Sir Walter Raleigh, Governor of Jersey, by Gosset


Jersey-born Isaac Gosset (1713-1799), who became an accomplished artist, including Royalty and gentry among his subjects, was the son of Huguenot refugees

General Conway (National Portrait Gallery), George III as Prince of Wales from the Royal Collection, George III, George I Wedgewood cameo, The Earl of Chatham

In many ways Isaac Gosset's career followed a similar path to that of Jersey-born artist John Helier Lander, but Gosset's subjects were George I, II and III and the queens, princes and aristocracy of the mid 18th century, whereas Lander worked some 200 years later with George V, George VI and the generals of the First World War.

Whereas Lander was a conventional portraitist, Isaac Gosset worked mainly with wax miniatures, having been introduced to the skills by his uncle Matthew, who was already an accomplished wax portraitist in London, although his nephew was to become more accomplished and famous.
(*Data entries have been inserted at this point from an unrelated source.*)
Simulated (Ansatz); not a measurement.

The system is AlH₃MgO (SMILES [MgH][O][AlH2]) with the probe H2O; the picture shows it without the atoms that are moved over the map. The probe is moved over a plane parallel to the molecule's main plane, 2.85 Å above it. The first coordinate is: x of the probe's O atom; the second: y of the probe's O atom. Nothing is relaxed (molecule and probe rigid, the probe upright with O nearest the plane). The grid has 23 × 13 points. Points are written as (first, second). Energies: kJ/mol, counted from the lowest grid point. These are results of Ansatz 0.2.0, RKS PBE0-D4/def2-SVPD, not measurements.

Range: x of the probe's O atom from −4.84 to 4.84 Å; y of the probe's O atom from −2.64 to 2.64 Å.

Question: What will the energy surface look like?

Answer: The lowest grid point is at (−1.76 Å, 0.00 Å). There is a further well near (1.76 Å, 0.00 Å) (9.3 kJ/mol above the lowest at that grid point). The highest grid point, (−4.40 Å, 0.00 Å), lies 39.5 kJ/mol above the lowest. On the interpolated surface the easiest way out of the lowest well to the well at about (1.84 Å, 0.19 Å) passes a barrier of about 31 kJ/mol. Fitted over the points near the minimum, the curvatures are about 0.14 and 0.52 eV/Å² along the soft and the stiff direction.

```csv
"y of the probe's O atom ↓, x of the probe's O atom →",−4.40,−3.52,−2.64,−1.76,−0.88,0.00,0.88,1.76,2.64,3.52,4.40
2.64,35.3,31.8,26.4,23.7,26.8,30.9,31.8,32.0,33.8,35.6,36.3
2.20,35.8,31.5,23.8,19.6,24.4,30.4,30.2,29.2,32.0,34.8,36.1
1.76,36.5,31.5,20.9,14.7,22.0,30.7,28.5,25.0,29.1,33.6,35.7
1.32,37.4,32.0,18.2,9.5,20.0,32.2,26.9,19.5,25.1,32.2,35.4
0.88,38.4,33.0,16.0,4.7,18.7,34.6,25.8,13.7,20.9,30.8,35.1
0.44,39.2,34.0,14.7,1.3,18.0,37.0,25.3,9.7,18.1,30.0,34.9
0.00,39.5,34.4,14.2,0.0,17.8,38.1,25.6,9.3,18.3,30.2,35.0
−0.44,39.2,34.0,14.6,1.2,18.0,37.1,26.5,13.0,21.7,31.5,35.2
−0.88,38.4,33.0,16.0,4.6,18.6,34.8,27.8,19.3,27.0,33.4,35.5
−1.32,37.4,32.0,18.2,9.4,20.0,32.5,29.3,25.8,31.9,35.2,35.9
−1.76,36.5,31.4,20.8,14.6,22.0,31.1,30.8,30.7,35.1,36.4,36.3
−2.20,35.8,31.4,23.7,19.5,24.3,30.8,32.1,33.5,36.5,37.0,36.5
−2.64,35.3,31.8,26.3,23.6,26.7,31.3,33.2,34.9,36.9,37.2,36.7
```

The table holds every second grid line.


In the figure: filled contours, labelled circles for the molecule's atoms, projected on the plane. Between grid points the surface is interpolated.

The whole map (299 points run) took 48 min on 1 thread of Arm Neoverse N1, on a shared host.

In 16th century France party leaders were outlawed and stripped of their honors and offices, including titles of nobility. In 1555 the Gossets, leaders in the movement, were denied their rank of nobility. In 1685 their estates at St Sauveur were confiscated by the government and Jean Gosset, a Huguenot, fled from Normandy and took refuge in Jersey.

The French Government offered to restore the Gosset estates, in about 1846, to the descendants of Jean Gosset, but Matthew Gosset, Viscount of Jersey, then the head of the family, refused to pursue the claim.

In Jersey, Jean Gosset and his family lived in Bagot Manor [1], where the family stayed for many years. Gossets are buried in the churchyard of St Saviour.

Isaac became a wax modeller and frame maker. He went to London to serve an apprenticeship with his uncle Matthew, a sculptor and wax modeller. He began by learning the craft of frame carving and continued to accept framing commissions in later life if the work was prestigious and profitable enough. He supplied frames to William Hogarth and Thomas Gainsborough, and the latter painted Gosset's portrait. Gosset is chiefly remembered, however, for the wax cameo portraits that he produced for the adornment of gentlemen's cabinets.

He discovered a secret process by which he tinted his wax to look like old ivory. Portraits of George II and III, Queen Charlotte, Frederick Prince of Wales and General Wolfe, who led the attack on Quebec in 1759 are among those which survive. The National Portrait Gallery has a medallion of General Conway, who was Governor of Jersey from 1772 and 1781 and there are eight of his portraits in the library of Windsor Castle. A printing plate for a banknote designed by Gosset is held by the British Museum. He was also commissioned by Wedgewood to produce originals for their Jasperware, but can only be associated definitely with a few works, among them a cameo of George I, which is in the Fitzwilliam Museum.

He had five children, and the elder son, Isaac, was a book collector in London, whose collection was sold at Sotheby's over three weeks after his death in 1812.

Biography

From A Biographical Dictionary of Jersey by George Balleine

Family

Isaac Gosset (1715-1799) was the sixth and posthumous son of Jean Gosset, a Huguenot refugee from Normandy, who came to Jersey with his father, also Jean, and married Susanne d'Allain.

As his father was buried in the Town Churchyard six weeks before Isaac was born, his birth on 2 May 1813 probably took place in St Helier, though later his mother lived at Grouville, where the boy was brought up. His uncle, Matthew Gosset, had acquired some fame in London by modelling portraits in wax. Isaac joined him, and learnt this art, and soon excelled his uncle.

The Royal Family and many famous men of the time sat for him. The National Portrait Gallery contains medallions by him of General Conway, Governor of Jersey, and Charles Townshend, Chancellor of the Exchequer. Eight of his portraits hang in the library at Windsor Castle, and others are in the South Kensington Museum.

Part of his success was due to his discovery of a secret process, by which he tinted his wax to look like old ivory. In 1760 he was elected a member of the Incorporated Society of Artists. He died at Kensington on 28 November 1799, and was buried in the old Marylebone Cemetery. His portrait was painted by Gainsborough. The Gentleman's Magazine in its obituary rather quaintly described him as "one of those ingenious men rarely to be met with, who are at the same time equally amiable and inoffensive".

He married in 1737 Francoise Buisset and had five children, Jeanne Madelain (1745- ), Elizabeth Ann (1744- ), Isaac (1745-1812), Abraham (1749- ) and Francoise (1749- ).